The two leaders acknowledged the significance of the U.S.-Japanese bilateral relationship going forward. “We confirmed with each other the importance of the U.S.-Japan alliance for areas such as the economy and national security,” Japanese Prime Minister Shinzo Abe said told reporters after his phone call with Trump.

Trump invited the prime minister to visit the White House on Feb. 10. “I hope to have a frank, meaningful exchange of opinions with him on a broad range of issues from the economy to security,” Abe said.

Saturday’s phone call follows Trump’s decision to withdraw from the Trans-Pacific Partnership, a massive free trade agreement encompassing 12 countries. The Japanese prime minister was a strong supporter of the Pacific trade pact, which was intended to serve as an essential cornerstone for his economic policies.

Abe views U.S. participation as vital to the TPP’s success. “The fundamental balance of interests is lost without the U.S.,” Koichi Hagiuda, deputy chief cabinet secretary, said during a press conference following Trump’s decision.

“We want to continue persuading the U.S. of the strategic and economic benefits,” Trade Minister Hiroshige Seko told reporters.

While Japan hopes to convince Trump of the merits of the TPP, it has agreed to consider negotiating new bilateral trade agreements, which Trump prefers to vast multilateral deals.

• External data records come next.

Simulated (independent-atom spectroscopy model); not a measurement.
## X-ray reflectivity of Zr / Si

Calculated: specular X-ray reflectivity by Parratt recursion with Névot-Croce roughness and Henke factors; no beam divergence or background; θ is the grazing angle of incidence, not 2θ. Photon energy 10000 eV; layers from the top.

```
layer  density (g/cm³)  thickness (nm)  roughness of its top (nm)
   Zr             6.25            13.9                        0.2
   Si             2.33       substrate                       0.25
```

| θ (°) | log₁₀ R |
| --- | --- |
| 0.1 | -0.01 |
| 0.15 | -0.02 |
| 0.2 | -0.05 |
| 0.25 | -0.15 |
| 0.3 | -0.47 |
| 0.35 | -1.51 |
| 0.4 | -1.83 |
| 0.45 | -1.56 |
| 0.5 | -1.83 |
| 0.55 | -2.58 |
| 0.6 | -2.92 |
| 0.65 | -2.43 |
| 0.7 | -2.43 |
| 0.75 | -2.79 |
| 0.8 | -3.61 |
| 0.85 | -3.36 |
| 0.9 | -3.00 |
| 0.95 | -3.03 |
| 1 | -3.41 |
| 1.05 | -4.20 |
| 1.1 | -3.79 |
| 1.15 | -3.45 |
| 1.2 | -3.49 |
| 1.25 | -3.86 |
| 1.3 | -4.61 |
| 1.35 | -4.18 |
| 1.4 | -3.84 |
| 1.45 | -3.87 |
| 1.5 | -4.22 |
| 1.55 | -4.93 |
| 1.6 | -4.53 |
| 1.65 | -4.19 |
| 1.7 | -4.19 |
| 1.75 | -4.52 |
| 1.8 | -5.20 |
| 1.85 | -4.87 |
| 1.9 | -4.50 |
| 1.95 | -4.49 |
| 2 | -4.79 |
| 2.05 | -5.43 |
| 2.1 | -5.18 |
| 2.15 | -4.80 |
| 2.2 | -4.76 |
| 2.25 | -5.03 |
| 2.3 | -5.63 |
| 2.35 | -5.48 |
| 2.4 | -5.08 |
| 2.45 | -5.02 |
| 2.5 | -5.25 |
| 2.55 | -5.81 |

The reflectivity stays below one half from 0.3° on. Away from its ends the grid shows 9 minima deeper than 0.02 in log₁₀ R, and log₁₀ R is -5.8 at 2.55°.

Although defense is a crucial component of the U.S.-Japanese relationship, economics and trade will play a role in setting the tone for future interactions.

On the campaign trail, Trump presented Japan as a competitor. Trump has criticized Japan for restricting access to Japanese markets through unfair tariffs on American auto exports. Japanese officials maintain that such accusations are unfounded, claiming that there are no barriers to trade. Trump has also argued that Japan does not contribute enough funding for the defense commitments provided by the American military.

Nonetheless, exchanges between Trump and Japan have been cordial.

The Japanese prime minister was the first world leader to meet Trump after his victory in the 2016 presidential election.

“[I am] convinced that Mr. Trump is a leader in whom I can have confidence,” Abe told reporters after their meeting, adding that he hoped to “maintain a relationship of trust” with the new administration.